Beer is a working-class beverage. Drinking beer is a working-class activity. Oregon brewers, who until '99 had Henry's as an example, got that. In the 80s, as brewpubs started opening up, they had a gritty look. Breweries were located in Portland's industrial Northwest (part of which has been overtaken by the Pearl). Tap handles for good beer appeared in working-class bars. It is my suspicion that one of the reasons Oregonians took to microbrewed beer was because it retained it's blue collar ethos.

In other parts of the country, this wasn't the case. The 80s were a time when Boomers were rediscovering all things artisinal, abandoning the 70s facination with pre-packaged cardboard food. Out went the Velveeta, in came the goat cheese. Boomers adopted Chardonnay, sun-dried tomatoes, and sea salt. And by the late 80s, microbrews. In other states, where there wasn't a long brewing tradition (you know, places where rail cars bearing the title "corn syrup" didn't pull up in front of a large, brick city brewery) micros were part of a middle- and upper-class culture. In places like California and Colorado, "boutique breweries" appealed to this group (and again, I just play a cultural anthropologist online) , but the mass of drinkers were left cold.

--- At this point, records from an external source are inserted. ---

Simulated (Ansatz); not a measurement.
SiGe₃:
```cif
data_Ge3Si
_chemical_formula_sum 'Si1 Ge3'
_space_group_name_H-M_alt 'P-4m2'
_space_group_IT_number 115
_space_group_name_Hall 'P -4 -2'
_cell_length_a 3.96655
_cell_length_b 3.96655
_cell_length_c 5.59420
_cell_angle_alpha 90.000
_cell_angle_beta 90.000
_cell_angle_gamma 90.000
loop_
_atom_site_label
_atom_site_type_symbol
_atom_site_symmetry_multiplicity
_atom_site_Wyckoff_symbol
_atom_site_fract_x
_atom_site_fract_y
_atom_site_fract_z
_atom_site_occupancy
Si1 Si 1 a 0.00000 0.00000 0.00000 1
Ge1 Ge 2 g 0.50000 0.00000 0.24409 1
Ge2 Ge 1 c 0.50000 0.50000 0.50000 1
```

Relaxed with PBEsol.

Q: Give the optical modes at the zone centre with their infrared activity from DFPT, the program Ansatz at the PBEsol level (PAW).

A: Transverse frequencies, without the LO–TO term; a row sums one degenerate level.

I mention all of this because a week or two ago I referenced the Rock Bottom Brewpub in a positive light. Although no one commented, behind the scenes, I took some heat. I get it; Rock Bottom is the opposite of gritty. It is chain-restaurant smooth, all the rough edges of personality and locality worn off by corporate flacks. It also carries with it the Colorado aesthetic, which embraces the homogenized and slightly upscale and eschews the funky and original.

All of these things are true, and I don't like to go to Rock Bottom. After getting taken to task, I did revisit the place, just to clarify. The food was tasty, if a bit overpriced, but the ambiance was still deadening. Except for reproductions of historic logging photos on the wall, we might have been anywhere in the country. The clientele tended toward a population I imagine don't spend much time thinking about beer.

But the proof's in the pint glass, and Van Havig's beers were excellent. We tried a porter, and excellent IPA, and a beer that was designed to suggest a hefeweizen (familiar to the clientele unfamiliar with good beer), but which was actually closer to a Belgian wit, with coriander and ginger. Stealth education, that.

I feel for Van, though; in terms of street cred, he suffers being at Rock Bottom. Partly because his beers will remain a mystery to a lot of folks that would otherwise love them if they were being served across the river at Lucky Lab, say. But even more because his beers are served at Rock Bottom, and it is and will remain such an un-Portland place.

(Yes, that was a random posting.)


  1. OK - I'm late adding a comment, particularly since I pointed to this post with some other thoughts.

    Anyway, you have to feel for brewers in Rock Bottom locations well beyond Portland. It's been several years since the chain gave individual brewers more autonomy. But I think many of the hardcore beer enthusiasts remember when the beer choices were much more corporate, and probably didn't back after that first visit.

  2. Yeah, if there was a point to this post, that was really it. From Van's perspective, it may not be that bad, though. He has the respect of his peers and has won plaudits from the press. In fact, he may even relish the audience he gets; unlike brewers at most other pubs, Van Havig may be able to boast a pretty high conversion rate to good-beer drinking.